On the other hand, if you were importing data and each line specified which table and column it had to go into you'd probably have to write a new SQL statement each time.


What was the time constraint due to, out of curiosity?

What did you do for a solution?


It was a neutron detector that stored the the position, energy, and time stamp into the database. The design spec was 10,000 neutrons per second, so that was the origin of the time limit.

Of course, half those neutrons arrived within a 20ms window, so we had a buffer to handle the load. However, however, if the average remained above the limit, the buffer would fill up. There was a brief discussion of just ignoring events when the buffer was full, but that could introduce systematic errors in the data that would be impossible to detect, so it was better for the database to just crash.

The solution was to tighten the slits on the neutron beam to lower the count rate to the point that we never filled the buffer. Granted, we were testing a high flux technique that, so that was a bit of a disappointment. Everything else in the instrument could handle an order of magnitude more neutrons, except this database.

By the way, to be fair to the database designers, they were working with Clinton era tech and were probably told that the flux rate would never be a SUSTAINED 10,000 events per second.


SQLite was released in the year 2000; it is 22 years old.

Because of its age, it does carry deprecated API components that are maintained solely for backward compatibility.

Notice how many _v2 and _v3 variants are present, denoting reworked aspects of the API:

https://sqlite.org/c3ref/funclist.html

A product of this age was designed (and redesigned) for specific needs. Unfortunately, your use case is not among them.


Is that a fact or an intuition?


Not the OP, but I can give two gains. First off, by passing an AST, instead of just an SQL string, we cut out a huge number of possibly SQL injection attacks. Second, in most of the projects where I've used of SQL, there's been some kind of database object that builds the actual query, which it then converts to a string. The database then takes that string and parses it into an AST. There's some performance gains to be made by skipping the middle man and just creating the AST directly.

Many years ago, I was on a project that needed to add rows to a database with a hard 10µs limit. Each rows was just four integers, so the writing part was trivial. However, allocating the string, formatting the integers to strings, then parsing the resulting string often put us over the time limit. Every time the time limit was breached, we lost about five grand. Why we were using an SQL database for this at all is a story for a different time.


You should be using prepared statements and variable bindings. You should never have to parse any statement more than once (many dynamic language interfaces even cache statements for you, and many SQLite libraries also offer an interface for this out of the box). You should also never be formatting integers into strings, but simply binding them to the prepared statement. I really hope you weren't interpolating them and formatting each statement with the literal values in the string. That would be horridly inefficient, and a bad misuse of any modern SQL database. I also hope you were properly using transactions to speed up your batches.

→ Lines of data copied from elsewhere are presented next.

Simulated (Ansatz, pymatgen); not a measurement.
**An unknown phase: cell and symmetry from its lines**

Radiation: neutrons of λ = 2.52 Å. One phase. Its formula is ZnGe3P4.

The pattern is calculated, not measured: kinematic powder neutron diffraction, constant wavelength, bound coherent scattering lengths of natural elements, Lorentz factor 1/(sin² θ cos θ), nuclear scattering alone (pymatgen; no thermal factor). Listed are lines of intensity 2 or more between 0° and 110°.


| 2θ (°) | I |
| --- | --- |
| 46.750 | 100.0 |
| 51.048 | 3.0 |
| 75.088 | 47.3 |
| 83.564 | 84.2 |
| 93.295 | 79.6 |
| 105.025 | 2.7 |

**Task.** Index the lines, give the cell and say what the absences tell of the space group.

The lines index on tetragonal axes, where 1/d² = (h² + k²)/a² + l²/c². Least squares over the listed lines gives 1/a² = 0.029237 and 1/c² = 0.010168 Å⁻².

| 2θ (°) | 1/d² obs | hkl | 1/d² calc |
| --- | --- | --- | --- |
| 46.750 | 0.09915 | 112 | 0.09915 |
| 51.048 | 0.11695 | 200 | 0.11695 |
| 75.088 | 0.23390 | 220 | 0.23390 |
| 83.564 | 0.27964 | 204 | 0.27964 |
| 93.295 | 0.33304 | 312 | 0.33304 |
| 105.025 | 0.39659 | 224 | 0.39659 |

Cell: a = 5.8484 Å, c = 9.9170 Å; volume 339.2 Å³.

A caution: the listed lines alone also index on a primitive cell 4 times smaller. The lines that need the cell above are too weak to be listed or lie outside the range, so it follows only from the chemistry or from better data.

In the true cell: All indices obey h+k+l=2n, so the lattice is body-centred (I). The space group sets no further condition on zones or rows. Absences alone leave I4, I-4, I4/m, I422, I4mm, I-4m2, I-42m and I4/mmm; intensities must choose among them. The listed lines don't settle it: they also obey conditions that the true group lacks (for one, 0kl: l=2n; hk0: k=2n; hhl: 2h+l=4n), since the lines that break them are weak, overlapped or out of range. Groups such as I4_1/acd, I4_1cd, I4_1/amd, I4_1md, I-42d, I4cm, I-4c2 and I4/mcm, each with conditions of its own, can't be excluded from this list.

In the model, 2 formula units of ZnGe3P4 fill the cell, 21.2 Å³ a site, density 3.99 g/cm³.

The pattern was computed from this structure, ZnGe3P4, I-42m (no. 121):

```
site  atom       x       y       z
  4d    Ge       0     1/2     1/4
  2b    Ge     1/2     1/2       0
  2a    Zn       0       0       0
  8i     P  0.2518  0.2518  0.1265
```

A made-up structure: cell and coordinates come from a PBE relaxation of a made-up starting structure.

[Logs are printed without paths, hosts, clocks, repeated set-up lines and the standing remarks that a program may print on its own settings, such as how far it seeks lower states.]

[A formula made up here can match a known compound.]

See: https://www.sqlite.org/c3ref/stmt.html


Having application build a string and pass it to a library which parses the string into an AST cannot be as efficient as just building the AST, right?


It's a lot more efficient for the human who is used to reading SQL to read the SQL (or even SQL-producing code) than AST


Type safety at compile time to begin with.


I’ve been trying to do exactly this. It must be possible.


PREPARE?


Didn't Microsoft LINQ try something like that? Was not particularly successful.


LINQ stands for Language-Integrated Query and is incredibly successful at its purpose of providing powerful querying functionality and extensions baked into the C#/.NET language space itself.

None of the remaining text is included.